/ 10 March 2000

Quantum leap in signalling

How 007 could send an unbreakable coded message to Moonraker

Michael Brooks

In New Mexico the light can be truly astonishing. Not because it gives the desert a strange aesthetic beauty, but because it contains coded messages.

Researchers at the Los Alamos National Laboratory announced recently that they have written data into single photons, the tiny packets of energy that make up light. They then fired these photons through the sunny desert sky. A mile later they picked those exact same photons out from the billions of others also hitting a detector, and then pieced the message together.

This mile-long path is a crucial breakthrough. The turbulent part of the atmosphere that can disrupt signals is about a mile thick, so it is now feasible to put data into a single photon and send it to a satellite. The information it contains can then be beamed to anywhere in the world. And, even more importantly, the nature of photons makes it impossible to eavesdrop: these coded messages are absolutely unbreakable.

The technique, which is set to provide a revolution in cryptography, is known as “quantum key distribution”. It is almost entirely equivalent to the systems currently in use to exchange messages by optical links, but there is one crucial difference.

While standard keys are protected by the almost insoluble mathematical problems used to create them, the quantum key is protected by something even more fundamental than clever mathematics. “Its security is based on laws of nature,” says Richard Hughes, head of the Los Alamos team.

A single photon is a quantum particle, and the laws of nature that govern such particles are extremely useful for code- making. The photons simply can’t be copied, and they can’t be diverted without disturbing their delicate state. An eavesdropper will affect the sequence of numbers in a way that the transmitter and receiver are easily able to check.

To establish a key, the researchers first encode binary data in the photons. Each photon can handle one digit – a clockwise- spinning photon, for example, might be a 1; anti-clockwise is 0. The whole key is a sequence of such digits, which can then be added to the digitised information you wish to secretly exchange. The receiver simply subtracts the digits in the key to reveal the original message.

With quantum channels into space, it will be possible for a Central Intelligence Agency (CIA) operative in South America to communicate with a satellite to establish a quantum key. The same satellite will also establish another secure key with CIA headquarters. The satellite can then mix these keys and send the agent the result.

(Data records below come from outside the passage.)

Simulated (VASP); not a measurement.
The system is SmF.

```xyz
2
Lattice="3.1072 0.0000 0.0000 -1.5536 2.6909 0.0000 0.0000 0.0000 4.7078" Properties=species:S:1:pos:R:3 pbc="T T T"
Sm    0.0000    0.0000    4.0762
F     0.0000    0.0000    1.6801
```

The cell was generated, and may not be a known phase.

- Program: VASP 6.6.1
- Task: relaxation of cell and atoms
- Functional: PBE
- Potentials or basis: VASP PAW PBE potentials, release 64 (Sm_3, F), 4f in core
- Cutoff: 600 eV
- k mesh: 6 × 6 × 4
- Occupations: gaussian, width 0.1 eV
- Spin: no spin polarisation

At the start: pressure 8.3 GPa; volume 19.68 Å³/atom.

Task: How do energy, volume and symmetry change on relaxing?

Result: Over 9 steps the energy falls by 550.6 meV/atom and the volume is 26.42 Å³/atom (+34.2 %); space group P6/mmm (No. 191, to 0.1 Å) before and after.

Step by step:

Using a combination of this mix and his own key, the agent can encrypt messages that only his bosses at headquarters can decode. So he can use any old radio to transmit schedules of mafia drug-running trips. It wouldn’t matter how good the mafia were at working out the CIA’s standard mathematical codes, this message would simply be impossible to read.

Eventually, Hughes says, such totally secure communication will be possible from anywhere on Earth. “Satellites would extend quantum key distribution to distances beyond those possible with fibres, and to situations with no fibre access.”

The project is now beginning to look seriously into space. “We are starting to make preliminary plans for a surface-to- satellite quantum key distribution experiment,” Hughes says.

As yet, though they do not have firm plans for putting an experiment on a particular satellite mission. Hughes believes a space experiment is probably five years away, since it will involve developing a practical and “spaceworthy” version of the system.

While they work through these issues, they are also quietly working towards perfecting quantum crypto- graphy with standard optical fibres. The Los Alamos team has already achieved record-breaking photon distribution networks: using the longest fibre available to them, they have transmitted quantum keys over 50km.

That means, Hughes points out, all of Washington’s high-security institutions could be linked by unbreachable “quantum- secure” communications lines. However, he won’t comment on whether such projects are actually under consideration.

It won’t only be a spook’s technology: quantum cryptography will undoubtedly find markets within private sector companies who demand privacy in their communications. Financial institutions will begin to use fibre-based quantum links in the next few years, and operators of satellites are likely to be more than mildly interested by the Los Alamos breakthrough.

As the world’s reliance on satellite-based communications increases, security against instruction interception and “hijacking” becomes ever more important. The tiny photon provides the world’s most reliable courier service. And it now delivers into space.

The Los Alamos researchers send one million key digits through the air every second. A truly random sequence of bits is necessary for the quantum key; they took their bits from the fluctuations of electrical noise. Depending on whether this specified 0 or 1, one of two lasers fires a single photon: the 1 laser fires photons with, say, clockwise spin; the 0 laser gives an anti-clockwise-spinning photon. The transmitter and receiver can compare the bits over a standard public communications channel to check for errors and eavesdropping and can choose which bits to use for a quantum key.

In the desert sun, the researchers lost around nine-tenths of the transmitted photons, but correctly interpreted 95% of those that arrived at the detector.